I believe that this problem has been resolved.
I am sorry but the problem is not solved, at least for stable/13 (abd116de1d4). Today one of my server for two hours was not able to serve any www page. I had an open ssh connection and was able to call 'sync'. After that everything returns to normal behavior. When the server was not able to respond to www requests I saw that 'systat -vmstat 1' reports 100% activity for two disks (mirror/gm0s1a). Now I am changing soft updated journaling to only soft updates.
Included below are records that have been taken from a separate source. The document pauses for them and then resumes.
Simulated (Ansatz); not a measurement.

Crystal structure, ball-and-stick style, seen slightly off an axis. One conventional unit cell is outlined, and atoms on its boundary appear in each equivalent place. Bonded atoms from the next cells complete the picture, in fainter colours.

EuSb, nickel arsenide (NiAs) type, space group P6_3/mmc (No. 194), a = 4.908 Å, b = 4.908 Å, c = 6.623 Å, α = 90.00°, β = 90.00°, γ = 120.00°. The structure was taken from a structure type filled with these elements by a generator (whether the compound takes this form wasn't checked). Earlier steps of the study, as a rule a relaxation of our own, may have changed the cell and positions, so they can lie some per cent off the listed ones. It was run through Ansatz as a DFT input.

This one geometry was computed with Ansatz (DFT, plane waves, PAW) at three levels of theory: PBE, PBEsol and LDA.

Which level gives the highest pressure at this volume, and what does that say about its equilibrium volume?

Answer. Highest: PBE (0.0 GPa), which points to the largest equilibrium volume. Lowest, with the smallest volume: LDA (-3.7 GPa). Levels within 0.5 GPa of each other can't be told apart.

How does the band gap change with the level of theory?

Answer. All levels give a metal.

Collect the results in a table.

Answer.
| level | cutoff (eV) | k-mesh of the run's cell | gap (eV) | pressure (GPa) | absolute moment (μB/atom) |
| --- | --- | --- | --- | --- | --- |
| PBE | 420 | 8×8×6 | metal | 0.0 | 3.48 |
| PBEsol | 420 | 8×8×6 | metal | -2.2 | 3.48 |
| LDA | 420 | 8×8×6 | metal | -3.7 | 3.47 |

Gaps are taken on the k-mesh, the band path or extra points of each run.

This happened to me too after upgrade to 13-RELEASE. Mostly mv and rm processes stuck at biowr state. After 'sync' everything returns normal. FreeBSD 13.0-RELEASE-p3 #0: Tue Jun 29 19:46:20 UTC 2021 root@amd64-builder.daemonology.net:/usr/obj/usr/src/amd64.amd64/sys/GENERIC amd64
(In reply to Tomasz Sowa from comment #20) (In reply to ATAG from comment #21) The fix for this problem was MFC'ed to stable/13 on Wed Jul 7 13:50:44 2021 in commit d36505493d2a876b37da0c7850ef906b1f32df08. You need to run a kernel compiled from stable/13 sources on or after this date to get the needed fix.